Stephen Covey died this week.
You may not have heard of him, or even of his multi-million best-seller The Seven Habits of Highly Effective People, which was published in 1989. But you will have worked for managers who, whether they knew it or not, were influenced by his work. And, sadly, you will certainly have been unable to avoid some of the monstrous language of business and "self-help" ideas that Covey unwittingly helped encourage with the success of his book.
Covey's publishing triumph provoked dozens of other wannabe sages into print. So there is, unfortunately, a circuitous but uninterrupted line running from this wise old man from Utah to the inanities of "The Office". That is not Covey's fault. Indeed, it shows how poorly his work has been understood.
Covey's seven habits are all to do with the development of character. This is not a book about surface impressions, or boosting your charisma, or fast-tracking your career. If anything it is the opposite. Covey said we had to work on our inner, private selves first before we started worrying about what the rest of the world thought about us.

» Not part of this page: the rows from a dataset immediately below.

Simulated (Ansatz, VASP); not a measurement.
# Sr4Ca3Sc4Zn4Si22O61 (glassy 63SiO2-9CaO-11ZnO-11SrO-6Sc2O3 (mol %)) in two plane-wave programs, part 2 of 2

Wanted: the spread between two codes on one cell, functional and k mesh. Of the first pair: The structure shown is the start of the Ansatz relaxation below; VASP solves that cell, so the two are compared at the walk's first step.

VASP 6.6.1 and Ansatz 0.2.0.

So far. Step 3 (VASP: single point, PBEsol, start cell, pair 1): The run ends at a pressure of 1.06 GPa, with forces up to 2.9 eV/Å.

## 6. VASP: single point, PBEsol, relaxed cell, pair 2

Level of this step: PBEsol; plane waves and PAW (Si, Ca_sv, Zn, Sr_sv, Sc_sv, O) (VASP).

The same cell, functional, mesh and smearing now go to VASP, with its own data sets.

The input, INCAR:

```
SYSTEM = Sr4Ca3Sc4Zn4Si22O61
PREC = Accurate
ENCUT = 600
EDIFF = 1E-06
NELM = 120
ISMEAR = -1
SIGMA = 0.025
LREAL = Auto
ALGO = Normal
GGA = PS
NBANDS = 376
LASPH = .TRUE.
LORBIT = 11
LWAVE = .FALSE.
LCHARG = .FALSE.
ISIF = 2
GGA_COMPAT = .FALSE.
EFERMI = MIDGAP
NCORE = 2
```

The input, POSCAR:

The habits are simple and homespun. "Begin with the end in mind", he told us; "Seek to understand before you seek to be understood"; "Put first things first"; "Think win-win." But the simplicity belies Covey's thoughtfulness and thoroughness. He was a university professor before becoming a "guru". And he had studied widely before distilling what he had read into his basic messages.
We have to learn to manage ourselves before we can manage others, he argued. And the timeless fundamentals of life - basing our work and relationships on sound principles - are what matter, not a flashy striving for effect, or "quick wins". In short, it is character that counts, and not simply personality, Covey said.
Viewed this way, his argument can be seen as slightly quaint and not at all modern. Until the great financial crisis struck, we had been living though an extended boom that was brash and exuberant. Flashiness ruled. Having a "big personality", and displaying charisma, seemed to be what mattered.
Perhaps in these more serious times the appetite for brash confidence will lessen. Character will come to the fore, ahead of personality. We will want more sober and trustworthy people running our businesses and organisations.
And perhaps, in the political context, Labour leader Ed Miliband might draw some comfort from this thought too. At the Labour party's annual business reception this week I saw him ask quite humbly for support from business, but very much along Stephen Covey lines. Help us to make our policies better, he said. Miliband was thinking "win-win". He "sought to understand before seeking to be understood".
The test for the prime minister, on the other hand, is to show that beneath his smooth personality there is a character there that is up to the hard task he now faces. It may be the case that he started in government "with the end in mind". What he has to do now is persist, and prove that he can be a Highly Effective Prime Minister.